It’s probably difficult to bring up pretty privilege considering the fact that it does sound like a shallow topic. It’s either you’ve been a receiver, a viewer or even an active participant in this principle but the crux of the matter is that we’ve all been affected by it in one way or the other.

The tale of why human beings are look obsessed & the privileges of pretty people.

I’ll keep it short and not so sweet: human-beings suck. They suck a lot.

I’m sure there’s a point in time where you approached someone to make friends with them because they were pretty.

I’m sure you’ve clicked on a youtuber’s video because he or she is gorgeous.

Let’s face it, the social media pages that usually have a lot of engagement are inundated by gorgeous women and men.

A cast for a movie usually has attractive people.

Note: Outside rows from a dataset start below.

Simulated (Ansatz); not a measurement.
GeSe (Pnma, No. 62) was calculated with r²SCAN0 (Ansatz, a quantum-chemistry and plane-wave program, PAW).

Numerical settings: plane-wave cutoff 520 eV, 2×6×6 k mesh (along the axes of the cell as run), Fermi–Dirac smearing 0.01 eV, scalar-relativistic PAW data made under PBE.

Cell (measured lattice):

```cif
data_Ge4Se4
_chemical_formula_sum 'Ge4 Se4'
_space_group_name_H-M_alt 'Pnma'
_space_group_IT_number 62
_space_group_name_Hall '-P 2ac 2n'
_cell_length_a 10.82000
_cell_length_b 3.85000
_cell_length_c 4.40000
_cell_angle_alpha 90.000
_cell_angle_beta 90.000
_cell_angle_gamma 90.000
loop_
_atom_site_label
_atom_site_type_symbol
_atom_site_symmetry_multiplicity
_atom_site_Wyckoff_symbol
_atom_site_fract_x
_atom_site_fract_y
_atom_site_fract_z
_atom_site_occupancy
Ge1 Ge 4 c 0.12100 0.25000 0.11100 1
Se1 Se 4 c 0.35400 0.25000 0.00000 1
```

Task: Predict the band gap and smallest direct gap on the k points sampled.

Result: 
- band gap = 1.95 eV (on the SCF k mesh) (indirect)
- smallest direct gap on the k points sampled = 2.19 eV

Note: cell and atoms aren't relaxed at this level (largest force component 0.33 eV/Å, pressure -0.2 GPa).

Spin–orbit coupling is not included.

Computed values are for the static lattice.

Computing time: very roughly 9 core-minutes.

Your TikTok feed is usually littered with beautiful people.

I’m sure a man has told you he first approached you because he thought you hac a great personality. Umm, that’s a lie. That man was lying through his teeth. None of you know each other or have ever seen each other in your entire lives for that matter. That being said, how could he possibly claim that you have a great personality? The truth is that he saw you from across the street and thought you were gorgeous. That’s why he approached you.

Many women have come out and explained pretty privilege. After all it’s no secret that a woman’s conceived social capital is her beauty and her youth. If you search pretty privilege, you’ll find a myriad of videos delving into this topic. Women will express that they get free drinks from bartenders. The women I have spoken to, claim that they often receive free rides to their destinations solely because of their beauty.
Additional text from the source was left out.